Gerrit & Mathilda settled in the big city. They lived INSIDE Chicago. (I think of all those pictures of slum quarters of immigrants with laundry out their windows and the kids running around kicking a ball in the streets of Chicago.) They also had 2 boys: WOPKO (who became William and my grandpa’s father), and GERRIT JR. (who is buried also in Chicago).
They lived in Dutch areas of Chicago. Lots of Dutch ended up in Chicago. WOPKO eventually married Katherine (Katie) and they came down to the Lafayette area.
In 1900, Gerrit Sr. was working as a “blacksmith helper” and they lived at: 233 103rd St., IN Chicago.
In 1910, Gerrit was in his mid-60s and worked as a “laborer in a car shop”. What this tells me is, they never had any money.
Gerrit dies in 1919. Mathilda is living with a daughter in 1920. The daughter’s husband worked as a “salesman of wholesale produce”. In other words, they grew vegetables somehow & managed to sell them. They didn’t have any money either.
Mathilda, it appears, never spoke any English. She was listed as speaking Dutch only in the census of 1900. She, as many Dutch women seem to manage to do, lived to be 90 years old, and died in 1935. Their death certificates put both Gerrit Sr. and Mathilda in Mt. Greenwood cemetary, Cook County, Chicago. Someone took their headstone photo for me. This is the same thing I do down here for others, wander cemetaries & take photos for family history. 
The Dutch names are amazing, and are also butchered terribly when transcribed. Mathilda was called “Tilke” for short, and in ACTUAL Dutch, her marriage name was: Tjipkje………..
Their children, as I have them all, were:
Antje (becomes “Annie”)
Bootje
Liewkje (becomes “Lucia,” then “Lucy”)
Loeuwtje (I think becomes “Rosie”)
Wopko (William)
Gerrit Jr.
and possible Rinske (This may be the one they call “Rosie” but I’m not sure if they are the same person.)
Wopko is the father of George, my grandpa. George hated his dad. He evidently was a mean person. George was born before Wopko and Katherine had been married 9 months. However, I’ve seen his picture and he looks like the spitting image of George, so I believe he is the father. Then they had 10 more kids.

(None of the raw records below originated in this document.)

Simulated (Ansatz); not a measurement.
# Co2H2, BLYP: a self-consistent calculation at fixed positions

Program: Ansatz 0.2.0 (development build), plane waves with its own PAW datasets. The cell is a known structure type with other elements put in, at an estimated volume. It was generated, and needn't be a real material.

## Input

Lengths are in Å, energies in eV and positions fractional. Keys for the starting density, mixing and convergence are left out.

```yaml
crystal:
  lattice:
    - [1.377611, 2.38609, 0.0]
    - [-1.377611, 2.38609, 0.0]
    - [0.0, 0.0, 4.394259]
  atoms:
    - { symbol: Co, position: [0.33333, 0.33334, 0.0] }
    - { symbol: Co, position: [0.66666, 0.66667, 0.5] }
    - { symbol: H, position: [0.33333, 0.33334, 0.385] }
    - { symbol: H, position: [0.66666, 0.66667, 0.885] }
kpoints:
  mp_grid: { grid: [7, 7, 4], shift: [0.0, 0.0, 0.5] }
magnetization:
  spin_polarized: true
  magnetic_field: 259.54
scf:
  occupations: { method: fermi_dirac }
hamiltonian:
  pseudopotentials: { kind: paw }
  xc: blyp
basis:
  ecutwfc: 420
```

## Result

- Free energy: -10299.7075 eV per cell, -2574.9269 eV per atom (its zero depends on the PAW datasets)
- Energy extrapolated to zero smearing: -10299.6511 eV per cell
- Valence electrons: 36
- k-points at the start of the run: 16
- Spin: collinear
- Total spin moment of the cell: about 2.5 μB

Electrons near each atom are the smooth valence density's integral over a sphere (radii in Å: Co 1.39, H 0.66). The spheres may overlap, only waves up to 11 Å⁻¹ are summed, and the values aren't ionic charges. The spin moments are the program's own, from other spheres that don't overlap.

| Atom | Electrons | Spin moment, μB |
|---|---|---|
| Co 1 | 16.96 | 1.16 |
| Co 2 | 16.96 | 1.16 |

the Reids in southern Indiana

January 2, 2012
If I were to “go home” for me, personally, I would live in southern Indiana. The patriarch James Agnew settled there after the Civil War (coming there from Ohio) & lots of Agnew relatives still all live there in New Albany. We are some of the very few who left. My grandma Mary Reid who married John Wesley Agnew (son of James) grew up in Bedford. Her family settled there, coming up from Kentucky. Today I was researching her family some more.
 
Mary’s parents were Charles Reid and Cora Belle Owens.
 
Charles’ parents were Alexander J. Reid (b.1929) and Nancy Jane (Smith) (b.1834). Both Alexander and Nancy came to southern Indiana from Kentucky. They seem to have been married in 1850. Nancy reports this in one census, but I cannot find any official marriage record, so far. Nancy reports she got married in 1850, at age 16.
 
They had 9 children. Charles, my great-grandfather, was # 6. He was born in 1865. His siblings were:
Martha b.1854
Thomas Hugh b.1857
Sarah b.1859
Mary L. b.1862
John Marshall b.1863 and lived as an adult in Indianapolis
Charles b.1865 (my great-grandfather)
Ida B., b.1867, married Frank Turner
Nelly G., also called “Emma” b.1870
and the baby, George W., b.1872.
*There seems to be another son, John, who is listed as a brother surviving Charles in 1917, but I do not find him in any census record so far.
 
In 1900, the mother, Nancy Jane, was living only with son Thomas Hugh, but still listed herself as married. Where was Alexander, her husband?? I do not know. Alexander lived to 1909.
This son, Thomas, was 43 and not married in 1900.
 
Nancy lived to 1912. I still need to find her in 1910 (where she was living & w/ who).
Nancy and Alexander are buried together, in Bedford. I have enclosed their marker. Green Hill cemetary.
 
Charles Reid, their son & my great-grandfather, dies of diabetes at age (52), in 1917. At that time, he was a stone mason in Bloomington. He is buried also in Bedford.

new year’s eve post 2011

December 31, 2011

New Year’s eve 2011. The eve of a new year in my life. What will it bring?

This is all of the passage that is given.